No, if I haven't, because I'm turning the second one on its head. All right. So based on your comments, John and Randy, it sounds like you're confident you have the headcount and cost structure to support greater than 20% revenue growth. So given everything you just said, Randy, help me understand why you're confident that you can support greater than 20% revenue growth?

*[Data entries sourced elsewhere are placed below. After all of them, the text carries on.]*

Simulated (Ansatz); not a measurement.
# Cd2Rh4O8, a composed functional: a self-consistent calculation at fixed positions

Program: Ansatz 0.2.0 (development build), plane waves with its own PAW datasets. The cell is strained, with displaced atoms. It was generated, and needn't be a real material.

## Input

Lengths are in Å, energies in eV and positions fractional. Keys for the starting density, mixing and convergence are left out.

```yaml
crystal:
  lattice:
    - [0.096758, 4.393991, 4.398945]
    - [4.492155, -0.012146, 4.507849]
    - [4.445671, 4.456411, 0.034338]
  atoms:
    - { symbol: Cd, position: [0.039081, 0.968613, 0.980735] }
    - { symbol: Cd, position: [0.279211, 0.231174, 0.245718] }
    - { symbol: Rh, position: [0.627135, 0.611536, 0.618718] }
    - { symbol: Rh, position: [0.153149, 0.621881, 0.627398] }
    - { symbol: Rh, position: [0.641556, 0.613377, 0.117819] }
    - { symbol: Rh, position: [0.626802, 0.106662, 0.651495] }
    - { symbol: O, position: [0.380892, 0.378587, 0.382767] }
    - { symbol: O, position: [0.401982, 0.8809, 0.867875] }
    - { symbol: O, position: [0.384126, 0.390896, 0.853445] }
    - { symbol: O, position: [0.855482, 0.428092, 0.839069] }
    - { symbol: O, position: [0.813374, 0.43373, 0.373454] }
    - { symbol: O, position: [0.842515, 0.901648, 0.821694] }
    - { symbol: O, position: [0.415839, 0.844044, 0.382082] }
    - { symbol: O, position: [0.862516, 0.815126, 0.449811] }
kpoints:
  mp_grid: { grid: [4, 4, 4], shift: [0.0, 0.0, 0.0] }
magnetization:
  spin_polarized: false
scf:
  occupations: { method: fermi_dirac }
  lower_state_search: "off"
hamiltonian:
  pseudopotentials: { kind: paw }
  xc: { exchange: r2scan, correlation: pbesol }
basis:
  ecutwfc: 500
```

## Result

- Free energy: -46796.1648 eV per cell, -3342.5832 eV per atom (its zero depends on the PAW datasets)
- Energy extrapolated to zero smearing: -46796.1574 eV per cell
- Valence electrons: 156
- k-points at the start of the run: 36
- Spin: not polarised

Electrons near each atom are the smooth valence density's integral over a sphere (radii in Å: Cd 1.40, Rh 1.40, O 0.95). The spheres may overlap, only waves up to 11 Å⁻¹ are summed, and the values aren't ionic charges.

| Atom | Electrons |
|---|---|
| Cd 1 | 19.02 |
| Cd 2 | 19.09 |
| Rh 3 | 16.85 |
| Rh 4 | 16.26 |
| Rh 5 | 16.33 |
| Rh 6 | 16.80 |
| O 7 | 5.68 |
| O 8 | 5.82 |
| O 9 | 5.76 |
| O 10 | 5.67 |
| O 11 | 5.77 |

In the long run, which I believe means more than just a few years, we are still confident that our growth will fall in the 10% to 20% range. As I previously mentioned, our recurring revenue has grown at a 10% CAGR over the last five years, suggesting we will exceed that in the future. I think we have a few years ahead where growth will likely exceed 20%. To explain, if we have 10,000 suppliers or facilities in our current network that are likely to be impacted by Rule 204, that amounts to about $25 million a year in revenue from our existing customers. This situation needs to be addressed by January 2026. All these customers, along with others who aren't our clients yet, will likely engage in some form of traceability. Why shouldn't we be the ones to lead in this area? When we consider the market share we believe we can capture, especially given that these are current customers and we have the lowest cost to implement these solutions, the opportunity seems great. Over the next few years, I expect our growth rate could exceed the 10% to 20% range, especially as we scale. While this will push our growth beyond the upper limit for a few years, I don't anticipate it will sustain that level for 10 or 20 years as it eventually transitions into larger figures. We do have the personnel necessary for this task. It does require some reduction of our non-go-forward customers and non-core activities. However, this allows us to focus our most experienced team on the issue, which is essential for an operational business. Additionally, we will be hiring more staff, though it's unclear how many we will need until we complete several implementations in the coming year, specifically hubs that support multiple spokes. We need to determine the resources necessary for these implementations. Our plan is to consistently add a few employees each year; it won’t be in large numbers but rather a few each year. I believe this will mainly be on the implementation and sales sides of our business, rather than other areas. I hope that answers your question well.

Speaker 4

Given your strong balance sheet and solid free cash flow, can you share your current perspectives on mergers and acquisitions?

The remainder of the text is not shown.